Chances are, only the really bad options would happen first. The others are more complicated to carry out.
Still, the anticipated political costs of the New York civil and criminal trials now loom greater than initially anticipated before this moment of decision came into focus. It’s worth remembering that when the campaign began, neither the possibility of a large monetary judgment against Trump nor the New York criminal case were at the top of the list of things that conventional wisdom suggested were directly threatening to Trump’s political prospects.
That’s largely because *only* being an adjudicated tax fraud and *only* paying hush money to influence an election pales in comparison to engaging in the violent overthrow of the government or stealing top secret documents and refusing to return them.
I can understand the point of this comparison. But I never believed it would diminish the political resonance of Trump’s other crimes, because I don’t see it as an either-or situation. There will be a political and emotional price tag for Trump if Letitia James dismantles his holdings, and the prospect of being a convicted felon—regardless of the charges—carries unknown and potentially huge political risk.
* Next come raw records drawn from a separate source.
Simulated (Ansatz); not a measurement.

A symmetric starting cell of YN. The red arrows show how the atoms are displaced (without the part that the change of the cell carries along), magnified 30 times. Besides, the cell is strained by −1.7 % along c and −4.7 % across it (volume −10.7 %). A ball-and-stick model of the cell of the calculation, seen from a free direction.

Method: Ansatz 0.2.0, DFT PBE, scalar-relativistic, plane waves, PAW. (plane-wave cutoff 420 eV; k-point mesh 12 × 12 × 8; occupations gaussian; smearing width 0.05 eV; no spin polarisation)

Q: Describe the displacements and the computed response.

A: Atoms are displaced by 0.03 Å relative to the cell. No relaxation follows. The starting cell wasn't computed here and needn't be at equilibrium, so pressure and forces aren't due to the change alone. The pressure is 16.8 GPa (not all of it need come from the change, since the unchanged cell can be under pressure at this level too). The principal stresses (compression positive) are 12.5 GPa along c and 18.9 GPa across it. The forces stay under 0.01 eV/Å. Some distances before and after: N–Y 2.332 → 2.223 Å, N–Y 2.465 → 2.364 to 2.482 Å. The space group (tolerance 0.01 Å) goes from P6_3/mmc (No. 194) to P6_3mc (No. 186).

Because we have never experienced anything like this as a country—and because Trump has never been this close to accountability—we have no way to know how the civil and criminal matters that unfold today will play out in the election. But it is hard to believe they will do no damage.
Remember, Trump is running as an authoritarian figure, and the greatest threat to authoritarians is the perception of weakness. Trump’s political persona depends on perpetually winning. We don’t know what it will do to him or his campaign to be rebuked in such a meaningful way.
But we may be on the doorstep of finding out.